By BRIAN MOORE
A ‘MYSTERY’ boat has been discovered buried under years of mud and silt on the banks of the River Ilen in Skibeereen.
The remains of the boat were exposed while contractors continued the town’s flood relief work this week.
‘The bad weather and high tides have hampered us from getting a good look at what remains of the boat,’ Brendan Minihane of Cork County Council told The Southern Star. ‘We have very little information at the moment. However, the work to uncover the boat below an old quay wall at the Marsh, by archaeologist Julianna O’Donoghue and her team, is about to get underway and we will have more information about the boat as soon as this is completed.’
The discovery has generated a lot of interest, and different theories about the boat, and what it was used for, are being discussed.
‘I am convinced it’s a “sand boat”,’ Skibbereen resident and former town councillor Frank Fahy said. ‘That section of the Marsh, where the quay wall is and where the boat was discovered, was owned by Miss May Levis, whose father had a builders’ providers back in the late 1800s and into the early 1930s. They used to transport sand and other building materials upriver in flat-bottomed boats.’

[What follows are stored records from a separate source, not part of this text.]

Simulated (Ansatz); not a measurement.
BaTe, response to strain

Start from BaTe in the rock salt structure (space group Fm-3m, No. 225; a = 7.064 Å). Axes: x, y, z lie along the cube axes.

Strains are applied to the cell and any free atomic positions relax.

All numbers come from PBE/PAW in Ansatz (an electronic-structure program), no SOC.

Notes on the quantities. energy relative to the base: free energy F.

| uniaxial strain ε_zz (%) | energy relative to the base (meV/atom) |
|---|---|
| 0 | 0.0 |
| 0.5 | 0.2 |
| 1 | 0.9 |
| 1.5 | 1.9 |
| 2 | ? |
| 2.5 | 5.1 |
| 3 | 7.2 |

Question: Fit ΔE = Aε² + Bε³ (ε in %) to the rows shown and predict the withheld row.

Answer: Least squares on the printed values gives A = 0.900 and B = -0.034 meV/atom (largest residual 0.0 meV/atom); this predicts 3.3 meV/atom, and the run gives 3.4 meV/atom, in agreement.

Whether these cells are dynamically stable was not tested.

However, identifying the remains of the boat at this point is proving difficult for Ms O’Donoghue and her team, as there is a lot of excavation work to be carried out first.
‘At the moment our plan is to uncover the remains first,’ Julianna said. ‘We are putting together a work plan and I have been in contact with the National Museum, the National Monument Service, and the contractor, so that we can proceed to the first stage of the project, which will be to uncover the boat. We’ll know more over the next few days.’